Re: Current Transformer to PIC Interface

Discussion in 'The Projects Forum' started by gg339, Oct 3, 2008.

  1. gg339

    Thread Starter New Member

    Sep 23, 2008
    1
    0
    Hi all,

    Hoping I can get a bit of advise.....

    I'm working on an interface as above, and I have a 3200:1 current transformer, trying to measure a maximum of 52A @ 230V AC. I want to convert the reading from the CT into a 0-5V reading suitable for input into a 16F877 PIC ADC, and unfortunately things are not working out.

    Based on my calculations I have chosen a burden resistor of 307Ohm (V=IR/T..... 5=52*R/3200 therefore r=307ohm), giving 0.095V per amp out.
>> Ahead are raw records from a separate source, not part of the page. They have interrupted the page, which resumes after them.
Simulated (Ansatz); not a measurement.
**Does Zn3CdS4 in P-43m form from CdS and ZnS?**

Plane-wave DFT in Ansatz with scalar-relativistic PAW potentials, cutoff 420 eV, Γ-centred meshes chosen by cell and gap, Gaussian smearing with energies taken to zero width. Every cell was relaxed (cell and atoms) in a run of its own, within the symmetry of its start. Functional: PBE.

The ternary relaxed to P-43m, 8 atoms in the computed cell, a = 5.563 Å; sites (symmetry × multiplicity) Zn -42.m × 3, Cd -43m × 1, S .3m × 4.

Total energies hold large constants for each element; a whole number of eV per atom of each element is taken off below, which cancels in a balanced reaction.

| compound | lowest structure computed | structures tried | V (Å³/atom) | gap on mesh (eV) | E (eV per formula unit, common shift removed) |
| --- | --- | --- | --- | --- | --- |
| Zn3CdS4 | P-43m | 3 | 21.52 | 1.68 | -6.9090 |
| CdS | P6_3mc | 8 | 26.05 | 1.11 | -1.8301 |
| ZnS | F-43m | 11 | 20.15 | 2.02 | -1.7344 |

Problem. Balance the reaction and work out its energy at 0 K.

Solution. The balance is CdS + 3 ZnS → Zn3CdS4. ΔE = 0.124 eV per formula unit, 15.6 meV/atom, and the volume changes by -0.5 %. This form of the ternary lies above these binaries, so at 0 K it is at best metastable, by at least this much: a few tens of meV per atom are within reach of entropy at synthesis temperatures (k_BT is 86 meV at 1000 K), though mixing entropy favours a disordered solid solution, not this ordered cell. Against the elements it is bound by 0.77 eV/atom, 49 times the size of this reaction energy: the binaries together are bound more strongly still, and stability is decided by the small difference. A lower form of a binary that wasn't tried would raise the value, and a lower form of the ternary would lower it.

    My problems are this:-

    1. the voltage as measured across the burden resistor is an AC voltage, so therefore it will swing below 0, which will not suit the PIC.
    I tried a bridge rectifier, but I suspect that the voltage drop across the diodes was screwing my readings at low I, as there might not even be 0.7V developed by the burden resistor until many amps of current were flowing through the CT primary.

    I then read about of putting the rectifier before the burden resistor, with the theory that the rectifier will only rectify current, and then pass the current through the burden resistor to develop a proportional voltage - again (possibly due to my inability) this did not seem to work out too well.

    2. I thought about a differential op-amp circuit, but am unsure how to construct same.


    Has anybody any idea on how to accomplish this easily - I thought of an ade7753 chip but believe it is outside my progrmming ability on the PIC to sort out communications with it.

    Also, even after the bridge rectifier I seemed to have an AC voltage across the resistor - am I assuming correctly that this is due to insufficient smoothing after the rectifier?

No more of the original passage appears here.